Sitting in the darkness, I filled in the bubbles on the form: “male,” “age 25+,” and “street.” I leave the “family” bubble empty; each man appeared to be alone. I repeated the answers to my teammates. Neither disagreed.
What the Survey Records
Begun in 2005, the Point-in-Time counts are “snapshots” of a city’s homeless population, relying on volunteers’ perceptions of homelessness. As such, the surveys are prone to error. But volunteers guess about who “looks the part” of being homeless or in other distress, and count as best they can.
The survey also fails to ask for more detailed and useful information, such as specific age groups or ethnicities. It does not provide a full picture of the most vulnerable growing populations: infants and the elderly. The categories noted are “under 18,” “18-24,” “25+” and “U,” for unsure — when a person is unidentifiable, such as when bundled up in a blanket or under a vehicle.
Although the street tally has evolved from the original methodology, which asked seemingly irrelevant questions about whether someone had a shopping cart or a pet, the data collection remains insufficient.
To gather more accurate information, the count is followed with 1,000 in-person surveys over two weeks. The PIT contractor, Applied Survey Research, has found that “homeless respondents are more likely to be honest about their lives with homeless survey researchers.” The research team recruits and trains homeless people to work as enumerators and interviewers. The results are compiled during the next six months and become the recorded profile of the city’s homeless population.
The 2017 Numbers
Counting individuals in hiding is an undercount at best. But it’s necessary and better than not counting.
In 2017, the San Francisco PIT count was 7,499 people, just 40 fewer than in 2015. Though the number hardly changed, the city received $5 million more in federal funds, boosting its grant to $32 million.
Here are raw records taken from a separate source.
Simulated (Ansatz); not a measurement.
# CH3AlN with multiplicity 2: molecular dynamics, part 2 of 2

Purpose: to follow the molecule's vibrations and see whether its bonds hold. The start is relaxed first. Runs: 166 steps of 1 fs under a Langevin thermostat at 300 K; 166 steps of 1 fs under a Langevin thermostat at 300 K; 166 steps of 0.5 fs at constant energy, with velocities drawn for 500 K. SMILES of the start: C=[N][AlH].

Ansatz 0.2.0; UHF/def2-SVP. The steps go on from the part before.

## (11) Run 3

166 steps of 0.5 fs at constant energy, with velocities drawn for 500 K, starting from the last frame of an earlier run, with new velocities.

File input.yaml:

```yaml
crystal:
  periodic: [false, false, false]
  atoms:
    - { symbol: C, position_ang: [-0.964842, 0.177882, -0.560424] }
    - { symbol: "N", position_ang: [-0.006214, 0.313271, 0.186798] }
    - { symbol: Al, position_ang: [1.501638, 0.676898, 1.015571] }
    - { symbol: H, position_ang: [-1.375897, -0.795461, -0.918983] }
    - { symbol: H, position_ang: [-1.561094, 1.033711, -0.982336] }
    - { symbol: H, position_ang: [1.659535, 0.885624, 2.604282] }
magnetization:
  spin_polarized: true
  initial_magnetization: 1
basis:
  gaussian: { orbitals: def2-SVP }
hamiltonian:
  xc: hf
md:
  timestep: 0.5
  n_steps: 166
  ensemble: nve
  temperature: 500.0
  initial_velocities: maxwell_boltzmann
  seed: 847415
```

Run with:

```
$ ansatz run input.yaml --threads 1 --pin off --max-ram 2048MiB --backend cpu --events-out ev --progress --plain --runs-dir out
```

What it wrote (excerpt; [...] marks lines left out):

The 2017 count also revealed San Francisco had 882 homeless individuals per 100,000 residents, 25 percent higher than the national average of 664. That January night, 58 percent were found sleeping on the streets, unsheltered.
Supervisorial District 10, which covers the Bayview, had the second-highest concentration, with 1,275 homeless people. District Six, in the heart of downtown and including the Tenderloin, recorded 3,680 people.
More than two thirds of the homeless population (69 percent) had been San Francisco residents when they became homeless, and 21 percent had come from other California cities. Only 10 percent had moved here from out of state.
Across the United States, 553,742 people experienced homelessness in 2017, the first increase in seven years. As the most populous state, with more than 39 million people, California is also first in the nation with its homeless population of 134,278 individuals, followed by New York, with 89,503, and Florida, with 32,190 people who live precariously.
Lost Amid Cul-de-Sacs
With eyes fixed on the road, Donovan offered her insights on who to look for on the sidewalks.
“OK, so where I’ve seen people in public areas … like at the library near my house,” she said. “There’s two people that stay there on a regular basis. They curl up in the doorway because I think there’s heat near the door.”
But at 9 p.m., businesses were still open, and no one was seeking warmth in doorways along Mission Street.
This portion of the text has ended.